The value in not giving up is in itself. Just like goodness and kindness and mercy belong to themselves and answer to themselves.
Virtue and truth can be found in many places but are not moored to any of them. This is the center of gravity and how we maintain composure. Resilience comes from the assurance that our virtues—our principles, our convictions—are not bobbing on the murky tides of politics or ideologies or even religious institutions, but are true in themselves.
So it is okay that those conversations paused—that we’re listening together. That we felt a little too much in that moment to put into words and so we let them hover, softly, like fog between the trees.
I’ll be here when it’s time to talk again.
(Read the rest in the Quiet Corner substack)
As a child, the world was promised to be a big round thing of possibility. We were going to explore the universe and plunge into that glimmering cacophony of colors— the whirl of cities and peoples and jungles and deserts and animals we didn’t know the names of and places we saw in a book or imagined—we knew nothing other than the endlessness of a world that would expand to hold our huge hearts.
They said nothing of wonder calcifying, of defining the parameters of belief. I grieve that. I feel the weight of children who hang their paint-smeared smocks on the hook of practicality and production. If there’s anything we need right now it is some belief. Some wonder. Some hope in a world that isn’t this (gestures wildly around).
Many of you are better than me and can slip between the bitter cold angles to find pleasure, or can filter the existential muck. I can’t. Or won’t. In the forever lyrics Switchfoot, one of those 90’s bands Christian kids clung to like a life raft:
“We want more than this world’s got to offer
We want more than this world’s got to offer
We want more than the wars of our fathers
And everything inside screams for second life.”
We’re always chasing wonder and being told this is it, you’ve got to look inside to find it. Or be happy with the shaft of light that blazes through the vapor of your morning coffee. There is wonder there, no doubt.
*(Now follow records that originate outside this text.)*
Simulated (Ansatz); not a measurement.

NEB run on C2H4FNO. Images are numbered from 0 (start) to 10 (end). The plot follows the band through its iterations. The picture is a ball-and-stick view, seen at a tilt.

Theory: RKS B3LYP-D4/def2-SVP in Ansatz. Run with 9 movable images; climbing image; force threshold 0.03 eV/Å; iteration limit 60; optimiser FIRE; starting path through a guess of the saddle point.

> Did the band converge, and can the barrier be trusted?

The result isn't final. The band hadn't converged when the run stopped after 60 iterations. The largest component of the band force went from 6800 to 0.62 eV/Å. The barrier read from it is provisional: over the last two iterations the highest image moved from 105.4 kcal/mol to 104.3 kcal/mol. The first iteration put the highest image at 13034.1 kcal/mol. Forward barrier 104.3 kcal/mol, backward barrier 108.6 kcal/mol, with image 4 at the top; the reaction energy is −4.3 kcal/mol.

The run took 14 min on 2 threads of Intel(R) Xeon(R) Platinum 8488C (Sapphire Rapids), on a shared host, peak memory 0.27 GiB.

But I think wonder was never supposed to be constricted and that we’ve tried for force wonder; to commodify it, to mass produce it and funnel it through pixels and sugar until we’re so doped up that the world is one brown smear of stimuli.
It doesn’t have to be this way. Maybe a little more wonder could remind us of what it was like to be a kid, when we didn’t even grasp the concept of gravity and the only reason we weren’t floating into the stars was because the world was pretty amazing as it was and we liked being here, together.
I have sat through a hundred sunrises at this desk and felt something different every morning. But the last few weeks I’ve been trying to hitch my flagging resolve to that great ball of fire that peeks over the eastern hills– and I wonder at this burning star in the dead of a New England winter and I want that same relentless shouldering of light into the world. We need it.
This burning light of ours is not passive nor resigned. It is a believer, I expect. In us. Like each dawn, there’s some mercy in the light saying It’s alright. Try again.
There are a few texts every day from friends, usually reaching for levity or restating astonishment at the peril of dancing so near the edge of the world. And I’m doing battle every hour on the hour– not even for wonder, just for the crumbs on the floor. Enough to keep us going.
Burnout is real. We cannot binge panic and expect peace. We cannot swim in a storm forever. We cannot normalize eruptive humanity.
The hush before angular light strikes my forest reminds me that even cruelty must abate, even if only to regather itself. And that is all we need, just a few minutes between breaths to reassemble the pieces jarred out of place from weeks of turbulence– just a few minutes to outburn the shades and haints that come for our light.
It’s alright, friends. Let’s try again.
On hard days, I remember feelings more than pictures. The way my wife reaches for my hand when she is happy, to lock fingers like one of us might float off. Smelling my son’s head when he hugs me. The coarseness of granite slabs by the ocean in Northern Maine. The mountain air in my lungs when we break into the alpine zone and turn to survey the zeppelin clouds casting shadows miles long. The smell of books. The kind of soft laugh that breathes into and out from the same laughing daylight. Harmony? The sting of tears that sweep the world into an ocean when we finally release.
Used books are their own gift— I am obsessed with retracing the notes and highlights and underlines of other people. I have no idea who they are, where they come from, or why they read the very book I’m holding now. I could create whole worlds from that but for now will enjoy the brush with a stranger I’ll never meet.